The problem, as Rapson sees it, isn’t that the current crop of councillors don’t care about the city – it’s that they lack, in his view, the “energy and determination” to deliver change, as well as there being a culture of deference to the advice of unelected council officers, lawyers and Holyrood which is “holding the council back”. Rapson’s argument is that, rather than a weakness, the “vagueness” of councils’ remit in Scots law is a strength.

“Ultimately the councillors are there to speak on behalf of the citizens that elected them and make decisions, and what I would like to do as a councillor is to push the boundaries of the legislation surrounding local government,” he says. “Even if the council officers are a little bit uncomfortable, we should press on. What’s the Scottish Government going to do? Say ‘no, you shouldn’t do this thing that’s going to materially improve the lives of citizens in Glasgow’? As long as we’re trying to do a good thing, I don’t see why we shouldn’t do it as a council.” It’s that energy and determination to get things done that Rapson sees as a defining feature of the student movement and one of the key parts of his student experience that he hopes to bring into local politics.

There is perhaps a parallel there with Rapson’s most recent achievement in the student movement: the first, tentative steps towards re-establishing an independent National Union of Students for Scotland. Although the idea has been discussed on a number of occasions since the Scottish Union of Students merged into NUS UK in 1971, it was only this month that it was formally endorsed by NUS Scotland’s conference on the foot of a motion written by Rapson and brought to the conference through his students’ union. A joint statement issued after the conference by the presidents of NUS Scotland and NUS UK affirms: “We will ensure that the will of this conference is taken forward in good faith and with our full support and enthusiasm.” From Rapson’s perspective, this step is part of the project of democratising the student movement in Scotland.

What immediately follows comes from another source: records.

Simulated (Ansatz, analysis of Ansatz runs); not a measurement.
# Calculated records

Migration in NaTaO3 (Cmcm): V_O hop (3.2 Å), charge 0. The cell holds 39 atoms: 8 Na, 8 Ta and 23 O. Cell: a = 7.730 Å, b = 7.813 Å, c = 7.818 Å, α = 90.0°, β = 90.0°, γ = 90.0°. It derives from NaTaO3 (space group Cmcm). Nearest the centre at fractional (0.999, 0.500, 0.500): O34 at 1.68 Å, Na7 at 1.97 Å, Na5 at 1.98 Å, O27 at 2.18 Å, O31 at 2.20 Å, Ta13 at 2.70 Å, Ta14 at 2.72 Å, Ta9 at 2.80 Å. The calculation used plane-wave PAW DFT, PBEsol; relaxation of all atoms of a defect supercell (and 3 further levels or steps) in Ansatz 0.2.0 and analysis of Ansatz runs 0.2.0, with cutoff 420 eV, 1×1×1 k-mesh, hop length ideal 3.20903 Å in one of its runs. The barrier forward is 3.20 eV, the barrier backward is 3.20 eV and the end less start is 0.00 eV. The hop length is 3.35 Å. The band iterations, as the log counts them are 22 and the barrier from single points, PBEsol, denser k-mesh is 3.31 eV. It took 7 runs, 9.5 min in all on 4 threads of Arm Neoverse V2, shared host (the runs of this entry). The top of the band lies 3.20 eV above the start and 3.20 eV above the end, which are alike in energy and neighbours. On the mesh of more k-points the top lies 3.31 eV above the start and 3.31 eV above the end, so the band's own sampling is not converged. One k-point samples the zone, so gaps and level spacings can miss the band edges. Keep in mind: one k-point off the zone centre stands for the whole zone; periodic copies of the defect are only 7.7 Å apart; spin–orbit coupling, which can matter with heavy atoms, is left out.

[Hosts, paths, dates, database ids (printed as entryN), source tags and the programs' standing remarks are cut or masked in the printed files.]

He explains: “NUS Scotland at the moment has political autonomy. It can say what it believes and it can have a different position from NUS Wales or NUS-USI in Northern Ireland, and NUS UK centrally. But it doesn’t have organisational or structural autonomy, it doesn’t have its own resources.” He welcomed Matt Crilly, the outgoing president of NUS Scotland and one of Rapson’s predecessors as president of Strath Union, speaking in favour of his proposal at conference, particularly because he highlighted that the Union of Students in Ireland (USI) has ten times as many full-time elected officers as NUS Scotland despite representing fewer students overall. “We don’t really have a National Union of Students in Scotland,” Rapson posits. “We have a brand with a spokesperson – and that isn’t necessarily what the student movement needs or deserves in Scotland.”

Any change in NUS Scotland’s status is unlikely to happen quickly, which Rapson seems relaxed about. “It needs to go through years of a process, but that process gives us time to have a national conversation about what we want a new union to look like,” he suggests. “It’s not about going independent for independence’s sake, it’s not about replicating NUS UK but on a Scottish level – it’s about doing things differently and creating a national union that is more engaging, not just for student unions but students as well. It’s about directly connecting with students so they know they have a national union that fights for their rights as students and ensures that they’re treated fairly by the government and universities and colleges.”

Likewise, he believes that Glasgow City Council could do more to engage with young people and students. One way he proposes to do so is by embracing policies that recognise the urgency of the climate crisis, which he identifies as “the biggest battle of my generation’s lifetime”. Many of Rapson’s ideas have a “climate connection”, whether that’s his ambitious proposal to replace the M8 in the city centre with a high-density urban street (“because it’s better for people who live in Glasgow, and it’s better for the planet”) or his support for a massive expansion of free public transport overseen by a new publicly-owned and democratically accountable Strathclyde Transport Authority, which he contrasts to other parties’ proposals for a franchising model that would still allow private companies to be involved (“I’m in favour of going full hog – there’s no point taking a half measure”). His assessment of the SNP administration’s record is withering. “They made a lot of big promises about the transformational impact they would have in Glasgow and I haven’t seen it,” he says.

“People should vote for me on May 5th because if I’m elected to Glasgow City Council, I’ll provide a strong voice for young people and students, and more than that – everyday, ordinary Glaswegians – and I’ll bring a drive and determination for the council to work towards getting shit done,” Rapson promises. “We need to move Glasgow forward in a direction and at a speed of pace that’s needed. It’s not enough to just paddle in the water when the rest of the world is sinking. We need to push ahead and drive Glasgow forward.”